By Alex Lippa
---- — It may be the end of the road in Plaistow’s fight over taxes on the Beede Superfund property.
The New Hampshire Supreme Court denied the town’s reconsideration to hear the case last week.
“It’s shocking and very troubling that the property values on that site have now been trivialized,” Town Manager Sean Fitzgerald said. “This is unjust, unfair and just not right.”
Town officials have maintained the Beede group owes more than $1.5 million in back taxes, accumulating since 1990.

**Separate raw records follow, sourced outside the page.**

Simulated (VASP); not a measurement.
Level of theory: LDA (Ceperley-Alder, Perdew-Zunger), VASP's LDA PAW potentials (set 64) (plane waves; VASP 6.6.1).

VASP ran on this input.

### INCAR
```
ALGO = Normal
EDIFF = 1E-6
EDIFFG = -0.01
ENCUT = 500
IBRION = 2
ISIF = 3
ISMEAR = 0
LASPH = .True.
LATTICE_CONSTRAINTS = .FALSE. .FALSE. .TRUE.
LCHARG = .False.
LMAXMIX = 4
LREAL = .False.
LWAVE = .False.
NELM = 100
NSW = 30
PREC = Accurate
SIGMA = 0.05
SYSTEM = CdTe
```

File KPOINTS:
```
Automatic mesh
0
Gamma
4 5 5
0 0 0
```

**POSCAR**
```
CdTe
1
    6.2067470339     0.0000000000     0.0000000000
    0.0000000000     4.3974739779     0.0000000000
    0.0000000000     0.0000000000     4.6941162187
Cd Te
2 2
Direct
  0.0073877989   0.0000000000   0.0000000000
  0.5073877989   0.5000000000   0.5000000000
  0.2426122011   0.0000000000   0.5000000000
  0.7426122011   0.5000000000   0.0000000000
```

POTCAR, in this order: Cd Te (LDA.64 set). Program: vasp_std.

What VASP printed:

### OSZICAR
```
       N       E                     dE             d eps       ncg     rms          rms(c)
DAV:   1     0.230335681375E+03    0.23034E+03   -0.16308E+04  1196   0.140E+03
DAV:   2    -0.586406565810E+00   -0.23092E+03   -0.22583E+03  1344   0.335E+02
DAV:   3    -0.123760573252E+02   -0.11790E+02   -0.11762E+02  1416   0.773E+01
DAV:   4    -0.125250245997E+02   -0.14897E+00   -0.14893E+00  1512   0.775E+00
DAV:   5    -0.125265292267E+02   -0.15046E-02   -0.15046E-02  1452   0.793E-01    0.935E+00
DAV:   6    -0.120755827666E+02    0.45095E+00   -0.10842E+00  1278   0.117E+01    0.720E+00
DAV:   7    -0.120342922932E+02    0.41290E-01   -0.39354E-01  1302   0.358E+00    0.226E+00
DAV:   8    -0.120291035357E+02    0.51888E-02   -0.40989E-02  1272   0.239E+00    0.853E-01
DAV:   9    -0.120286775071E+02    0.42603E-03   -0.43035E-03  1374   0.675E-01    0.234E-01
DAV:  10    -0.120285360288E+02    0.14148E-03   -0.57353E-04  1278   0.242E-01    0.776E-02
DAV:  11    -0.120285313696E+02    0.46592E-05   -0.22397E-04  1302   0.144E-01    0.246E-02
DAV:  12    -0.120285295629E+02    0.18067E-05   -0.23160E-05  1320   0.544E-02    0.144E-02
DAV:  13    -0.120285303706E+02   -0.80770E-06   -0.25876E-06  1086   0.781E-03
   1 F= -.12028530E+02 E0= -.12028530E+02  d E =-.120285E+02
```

The Beede group, unaffiliated companies including ExxonMobil, Cumberland Farms and Sears, was deemed responsible for cleaning up thousands of gallons of contaminants which polluted the 39-acre site off Kelley Road. The Beede group has owned the property since 2009.
“The courts have spoken very forcefully again about the validity of the case we’ve made,” Beede group spokesman Greg Howard said. “Every step of our methodology has proven to be correct.”
The two sides have been fighting over the 2009 and 2010 assessed values of the site. The town had assessed the 39-acre property at $763,340, but the Beede group had assessed the property at zero.
After taking into account the $50 million needed to clean up the site, the state Board of Tax and Land Appeals sided with Beede in April and assessed the property at $200.
The town appealed that decision to the state Supreme Court, but on July 11, the court unanimously ruled not to hear the appeal.
On July 22, the town filed for reconsideration, but that motion was denied Thursday.
The next step for the town is still unknown, but Fitzgerald said officials won’t give up just yet.
“I will need to discuss this with the Board of Selectmen, but what’s important is we continue the question of fairness and equity,” he said. “That property has been contaminated. The town has and will continue to protect the value that we have in the Beede property.”
Members of the Beede group would like to put the issue behind them.
“Now that the New Hampshire Supreme Court has put this matter to bed, we just want to keep doing what we’re doing, which is treating the water and the soil,” Howard said.
While Fitzgerald was frustrated with the Supreme Court’s ruling, he also was annoyed that the Supreme Court did not hear Plaistow’s side of the issue.
“It should have been addressed by the courts,” Fitzgerald said. “To be dismissed in this matter seems to be very odd and raises a number of serious concerns about judicial due process.”
Work on the Beede Superfund site is continuing this summer, as the group plans to open a water treatment plant by the end of this year. The cleanup is expected to take until 2017 before the site can be used, but groundwater treatment could take up to two decades.